At the beginning of his book, The Road to Little Dribbling (2015), the American author Bill Bryson prepares to take a British citizenship test. Composed of questions about values, history, and traditions, the test is designed to assess if an adoptee has a sufficient understanding of Britain’s identity to be equipped for life in the UK. Over the last four years, Britons have faced two major challenges to their contemporary identity. In September 2014 the Scottish independence referendum threatened to cleave part of the United Kingdom from the rest, yet the union stood firm and, consequently, the Scots remain part of a whole. Nearly two years later the United Kingdom voted whether or not to continue a partnership with the European Union. The result of this poll was more fractious. The people of Scotland are still wedded to their closest neighbours but the nature of citizenship has been changed for all. As a Scot living in London, Niall McDiarmid’s survey of citizens in a redefined land takes on a personal significance.

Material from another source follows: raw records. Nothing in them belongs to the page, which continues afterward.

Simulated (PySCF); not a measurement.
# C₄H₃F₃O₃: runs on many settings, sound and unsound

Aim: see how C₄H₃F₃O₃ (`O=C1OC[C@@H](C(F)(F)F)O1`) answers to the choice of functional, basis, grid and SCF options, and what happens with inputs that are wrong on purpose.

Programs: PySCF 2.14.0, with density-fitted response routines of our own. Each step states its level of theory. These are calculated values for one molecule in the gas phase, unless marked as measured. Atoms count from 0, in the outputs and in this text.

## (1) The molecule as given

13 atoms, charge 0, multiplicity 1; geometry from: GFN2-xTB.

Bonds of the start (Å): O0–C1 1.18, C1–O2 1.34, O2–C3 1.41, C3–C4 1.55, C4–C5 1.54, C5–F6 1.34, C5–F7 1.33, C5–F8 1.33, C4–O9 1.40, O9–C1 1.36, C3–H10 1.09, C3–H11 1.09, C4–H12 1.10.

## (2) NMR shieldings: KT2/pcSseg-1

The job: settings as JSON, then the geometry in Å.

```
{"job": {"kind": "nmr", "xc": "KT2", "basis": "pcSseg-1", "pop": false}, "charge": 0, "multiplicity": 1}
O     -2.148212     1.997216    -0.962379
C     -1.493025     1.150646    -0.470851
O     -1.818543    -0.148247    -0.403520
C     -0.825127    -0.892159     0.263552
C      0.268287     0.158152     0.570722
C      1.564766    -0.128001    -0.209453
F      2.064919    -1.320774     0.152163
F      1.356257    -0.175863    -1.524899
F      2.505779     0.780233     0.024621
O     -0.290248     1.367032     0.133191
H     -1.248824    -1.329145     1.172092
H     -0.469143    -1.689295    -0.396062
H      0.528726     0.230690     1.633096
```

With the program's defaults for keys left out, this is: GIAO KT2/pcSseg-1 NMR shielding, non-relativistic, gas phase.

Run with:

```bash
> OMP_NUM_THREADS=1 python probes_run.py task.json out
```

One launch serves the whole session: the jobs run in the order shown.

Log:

Niall McDiarmid (b.1967) studied Photojournalism at the London College of Printing (1992-1993). Since 2011, he has been building an extensive record of the people of Britain, inviting those he approaches on the street to have their portraits taken. A limited budget has set parameters, restricting him to day trips on cheap rail tickets with no additional option of staying in a town overnight. McDiarmid’s project, appearing at the close of our current relationship with the European community, ends a story that another photographer began. In 1973, the year the UK joined the European Economic Community, Daniel Meadows started a fourteen-month journey around England in his Free Photographic Omnibus. Travelling from town to town in a converted double-decker bus that included a darkroom as well as living quarters, Meadows made portrait photographs of the people he met. The differences between McDiarmid’s project and that of his predecessor are modes of transport and time spent with his subjects, yet there are many continuous and acknowledged links.
McDiarmid’s pictures are simply posed portraits, front-facing, with subjects looking directly at the camera; the complexity of these images is their range as a typology of characters and, more startlingly, the vivid play of pattern and colour. The viewer is presented with very little information about each person, only where and when they were photographed. These are visual documents that require direct engagement.
A small portion of McDiarmid’s collected portraits has been published in Town to Town by the Bristol-based RRB Photobooks. Dating from May 2011, in Brighton on England’s south coast, to August 2017, in Dingwall, Highland of Scotland, McDiarmid’s survey weaves across countries; this is reflected in the layout of the book that is arranged neither by geography nor chronology.
The opening photograph, nestled between title pages, shows two youngsters in school uniform: a white boy holds hands with a black girl. Taken in Derby in 2014, the image makes a clear visual statement regarding integration. McDiarmid is familiar with both Daniel Meadows and his work, acknowledging the similarities in their approaches. Following his tour of towns in the early 1970s, Meadows published his own book Living Like This: Around Britain in the Seventies. These pictures are in the established black and white documentary photography of the period. On the cover is a portrait of two young white women, Lyn and Stella Brasher, whom Meadows met in Southampton in 1974. Forty years later, McDiarmid visits the city, making his own double portrait of two young black men. McDiarmid’s colour image reflects the change that has taken place for the practice of the documentarian: the grit of monochrome replaced by chromatic splendour. Meadows has also updated his early work by revisiting his subjects to produce ‘digital stories’—short video pieces that include spoken commentary and re-photographed portraits. Discussion between these photographers, their subjects and their photographs is continually evolving.
In the introduction to Living Like This, Meadows describes his early collaboration with his friend Martin Parr. The connections between Meadows, Parr and McDiarmid are affirmed through McDiarmid’s exhibition Town to Town at the Martin Parr Foundation (from 31 January to 12 May 2018). The stated aim of Bristol’s newly launched Foundation is to support important photographic work that focuses upon the British Isles; a clear attempt to explore people and place at a juncture in time when there is a movement to assert national identity and separateness. McDiarmid’s project is sparing with its written evidence, leaving viewers to wonder about these British citizens. Perhaps the test of citizenship is not so easy to pin down, and like Bill Bryson who now holds dual nationality, it is something that is in constant flux.